Who you gonna call?
Diane Ravitch, E.D. Hirsch and Dan Willingham played FadBusters at a panel discussion on 21st Century Skills hosted by Common Core in Washington, DC on Tuesday afternoon, along with Ken Kay, who heads the Partnership for 21st Century Skills (P21).
For those who have only just arrived on our planet this morning, the highly visible and well-financed 21st Century Skills movement seeks to put information and communications skills, critical thinking and problem solving “at the center of US K-12 education.” Ravitch pointed out that the zippy name notwithstanding, most of the ideas promoted by P21 have been with us for over a century. “After examining the materials associated with P21,” she quipped, “I concluded, to quote the noted philosopher Yogi Berra, that ‘it’s like déjà vu all over again.’”

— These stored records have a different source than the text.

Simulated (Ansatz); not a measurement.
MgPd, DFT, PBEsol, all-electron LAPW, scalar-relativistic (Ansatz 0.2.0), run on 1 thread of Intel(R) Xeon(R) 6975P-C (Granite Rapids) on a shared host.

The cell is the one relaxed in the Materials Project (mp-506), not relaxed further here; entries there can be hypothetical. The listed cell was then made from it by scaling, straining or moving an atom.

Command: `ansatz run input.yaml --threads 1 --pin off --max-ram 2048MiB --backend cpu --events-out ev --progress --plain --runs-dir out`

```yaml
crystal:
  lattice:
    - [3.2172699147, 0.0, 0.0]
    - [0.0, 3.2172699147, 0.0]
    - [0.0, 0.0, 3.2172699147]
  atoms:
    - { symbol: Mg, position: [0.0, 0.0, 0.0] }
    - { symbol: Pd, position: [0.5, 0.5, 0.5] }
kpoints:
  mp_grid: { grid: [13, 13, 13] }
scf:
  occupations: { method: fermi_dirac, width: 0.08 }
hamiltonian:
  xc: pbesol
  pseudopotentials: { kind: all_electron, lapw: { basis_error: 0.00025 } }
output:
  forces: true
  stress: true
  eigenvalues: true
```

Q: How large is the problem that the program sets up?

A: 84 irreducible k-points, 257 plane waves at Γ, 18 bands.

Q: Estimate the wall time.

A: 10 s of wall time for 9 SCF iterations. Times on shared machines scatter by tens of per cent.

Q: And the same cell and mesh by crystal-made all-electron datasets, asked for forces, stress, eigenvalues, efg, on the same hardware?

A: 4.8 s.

There is nothing new in the proposals of the 21st century skills movement. The same ideas were iterated and reiterated by pedagogues across the twentieth century. Their call for 20th century skills sounds identical to the current effort to promote 21st century skills. If there was one cause that animated the schools of education in the 20th century, it was the search for the ultimate breakthrough that would finally loosen the shackles of subject matter and content.
Bending over backwards to applaud its motives and goals, Hirsch nonetheless observed that the entire premise of 21st Century skills rests on a flawed assumption about critical thinking, problem solving and innovation: “The error at the heart of P21 is the idea that skills are all-purpose muscles that, once developed, can be applied to new and unforeseen domains of experience,” he noted. “This error is fundamental, and it is fatal,” he said.
It will lead to the same disappointments as the idea that reading comprehension is a how-to skill that can be developed through strategy drills. On the contrary, reading comprehension, communication, critical thinking, and the rest are inherently constituted by specific knowledge. More than that, if you have domain knowledge yet lack mere technical proficiency, you will nonetheless perform more skillfully than a proficient person who lacks relevant knowledge. There are many experiments supporting this, going back to de Groot’s famous 1946 experiments with chess masters. Incautious claims about the transferability of 21st-century skills from one domain to another are very misleading. No, let me put it more strongly. The how-to concept is just plain wrong.
The fallback position of 21CS proponents has become something to the effect of “we’re not saying academic content doesn’t matter. Kids need content AND skills.” But Dan Willingham pointed out that it’s inaccurate even to conceive of skills and factual knowledge as separate.
I often hear people say ‘Yes, yes, of course, knowledge is important. After all, you need something to think about.’ But there is more to it than that. Knowledge is not just something that skills operate on-knowledge is what enables skills to operate in the first place.
“Everyone understands that memorizing facts without skills is not enriching,” Willingham noted. ”People forget that training skills without facts doesn’t work.”
All credit and praise to Kay for taking on the challenge of defending 21st century skills in the face of such skepticism. He nonetheless found himself backpedalling, continually reminding the audience that P21 believes content is important. Ultimately, he conceded that the principal contribution of the 21st Century skills movement is ”offering a vision of a desired outcome.” Students need to be prepared to be more engaged civic participants and highly skilled workers. “It’s not our job to develop the model,” he said.

Alas, there was little in Kay’s comments that suggests he gets the idea that his vision cannot be realized by the specific methods he is promoting. Indeed, it’s not hard to imagine a Middle Ages version of Ken Kay, “offering a vision” of alchemy as the proper purpose of education. “It’s not our job to develop the model,” he might have said. “We’re merely articulating a vision that says the transmutation of lead into gold and discovering the elixir of life are vital 14th century skills.”
Good luck with that.
A broad, solid knowledge-based curriculum is square one for developing “21st Century Skills.” Inspired, creative teaching–not wish fulfillment codified by squishy, ill-defined standards–gets us the rest of the way. That might not fit on a bumper sticker, but it might work.